“Earth is here so kind, that just tickle her with a hoe and she laughs with a harvest.”
~ Douglas Jerrold 1803-1857
Something very cool happened yesterday afternoon as we went for a family walk to wheel the rubbish bin (it’s a glamorous life on the farm LOL!) down our long driveway to the road.
As I trailed behind Ben and the dogs I spied a funny shaped rock on the grass.
Only it wasn’t a rock, it was a pecan nut!
The straggly-looking trees lining one side of our driveway are young pecan trees and this year was their first fruiting. They were planted before we came, and we’ve nursed them along, not knowing what they were.
Oh my goodness. I’m a pecan farmer!!!
Ben and I scrabbled around and I filled my apron pocket with nuts. There are still a few more to drop, but it’s not a bad first harvest.
What to do with fresh pecans besides stuff some immediately into your mouth? Pecan pie. I love this recipe – it’s easy to make, and not too sweet or rich.
Ingredients – Short Crust Easy Pastry:
1 ½ cups plain flour, sifted
125g butter (4 and 1/2 ounces), chilled (unsalted if you have it) and cubed
1 egg yolk
2 tblspns cold water
(for a sweeter pastry you can add 1 tablespoon icing sugar)
Put flour in a food processor, and add a few chunks of butter. Run on, and then slowly feed in the rest of the butter until your mixture looks like crumbs. Add yolk and water and mix again until it is just together (it’s okay to add a little extra water if needed). Dump out onto a sheet of cling wrap, form into a disc, wrap and rest in fridge for ten minutes.

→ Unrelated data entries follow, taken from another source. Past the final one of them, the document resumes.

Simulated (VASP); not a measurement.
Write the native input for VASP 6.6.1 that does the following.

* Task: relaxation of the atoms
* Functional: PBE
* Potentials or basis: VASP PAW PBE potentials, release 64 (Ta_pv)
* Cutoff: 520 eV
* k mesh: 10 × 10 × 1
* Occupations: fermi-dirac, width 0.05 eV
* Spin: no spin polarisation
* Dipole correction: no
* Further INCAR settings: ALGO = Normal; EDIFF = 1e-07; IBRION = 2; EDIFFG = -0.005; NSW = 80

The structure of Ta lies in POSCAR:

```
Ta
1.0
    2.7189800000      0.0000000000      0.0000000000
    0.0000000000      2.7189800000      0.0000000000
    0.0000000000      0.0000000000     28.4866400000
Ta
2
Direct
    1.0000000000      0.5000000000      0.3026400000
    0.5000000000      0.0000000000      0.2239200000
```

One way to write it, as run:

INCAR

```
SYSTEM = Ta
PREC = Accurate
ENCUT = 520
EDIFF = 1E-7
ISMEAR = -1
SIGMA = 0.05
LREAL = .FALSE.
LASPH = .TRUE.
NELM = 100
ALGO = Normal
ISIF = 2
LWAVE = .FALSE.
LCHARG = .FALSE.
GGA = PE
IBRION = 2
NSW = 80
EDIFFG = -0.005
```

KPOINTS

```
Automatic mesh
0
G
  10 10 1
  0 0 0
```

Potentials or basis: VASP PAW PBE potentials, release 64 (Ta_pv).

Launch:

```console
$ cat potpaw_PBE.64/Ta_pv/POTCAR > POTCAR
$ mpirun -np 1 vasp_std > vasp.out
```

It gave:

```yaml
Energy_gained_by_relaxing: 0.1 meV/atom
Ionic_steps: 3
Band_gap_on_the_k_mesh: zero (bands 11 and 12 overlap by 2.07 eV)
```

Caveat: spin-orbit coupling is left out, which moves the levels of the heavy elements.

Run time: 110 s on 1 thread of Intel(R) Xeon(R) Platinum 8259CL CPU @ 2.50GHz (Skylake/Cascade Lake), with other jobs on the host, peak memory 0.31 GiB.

Find a 20 centimetre (9 inch) spring-form pan, or pan with removable base if possible, or ordinary pie dish if not! Grease well.
Roll chilled pastry out thinly between two sheets of cling wrap or greaseproof paper. Take top piece off and use bottom sheet to turn pastry upside down and manuever pastry into dish. Remove plastic or paper, press in gently and trim off edges. Keep any extra pastry for little pie cases or turnovers etc. Pop back in fridge ten mins to rest.
**Preheat oven to 190 degrees celcius (375 degrees fahrenheit)
Bake blind for ten minutes (ie place sheet of baking paper in pie dish and weigh down with rice, beans etc), then remove paper and rice and cook eight to ten more minutes until golden brown. Remove from oven and let cool on bench while you make filling.
** Turn down oven to 180 degrees celcius!! (350 degrees fahrenheit)
Ingredients for Pecan Filling:
1/2 cup Golden Syrup
1/3 cup soft brown sugar
50 grams (3 and 1/2 tablespoons) melted butter
2 eggs lightly beaten
1 tspn vanilla extract
1 to 2 cups pecans (depending on how deep your dish is)
Put all ingredients except nuts in bowl and mix well. Add nuts and stir to cover then pour mixture into pie dish.
Check that you turned the oven down! Bake pie for 20 minutes, checking in the last few minutes to make sure it doesn’t burn. (If it looks like it’s getting too brown turn oven down or remove pie.)
Cool at least a little before you eat (the roof of your mouth will thank you), and enjoy with cream or ice-cream.